At King’s Cross, a Channel Tunnel terminal, a new Underground concourse and a new station for Thameslink are being built. At the bottom of an open shaft about twenty feet deep, walled partly in concrete, partly in brick and partly in raw clay, two mechanical diggers on caterpillar tracks are at play. They are too small to have cabs. Operators in yellow coats and hard hats direct them by way of long cables ending in consoles on which they push joysticks, as children do to send toy racing cars whizzing about. Down there in the mud the diggers heap spoil into piles. A full-size earth-moving machine reaches down, claws out bucket-loads of earth, concrete and brick and dumps them into skips.

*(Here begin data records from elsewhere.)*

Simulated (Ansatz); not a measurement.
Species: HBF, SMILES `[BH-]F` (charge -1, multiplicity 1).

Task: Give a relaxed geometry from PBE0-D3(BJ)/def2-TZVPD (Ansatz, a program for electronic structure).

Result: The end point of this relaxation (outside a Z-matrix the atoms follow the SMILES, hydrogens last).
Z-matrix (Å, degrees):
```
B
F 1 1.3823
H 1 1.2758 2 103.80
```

I know this hole in the ground well. The contractors supply generous windows of clear plastic, and you can spend a minute or two every day keeping track of progress. Work on the Channel Tunnel itself, on the ring main for London’s water, and on the Jubilee Line extension, happened out of sight. Engineering isn’t always a spectator event, and new technology often lacks the drama of older ways of building. For example, the Victorian building at St Pancras has Gothic overtones and can be read in the way you read a cathedral vault: the eye follows ribs and feels the stress as the weight the ribs support is brought safely to the ground. The new train shed, now open though not yet complete, is a large, flat-roofed box: post-and-beam architecture, visually more primitive than the old building.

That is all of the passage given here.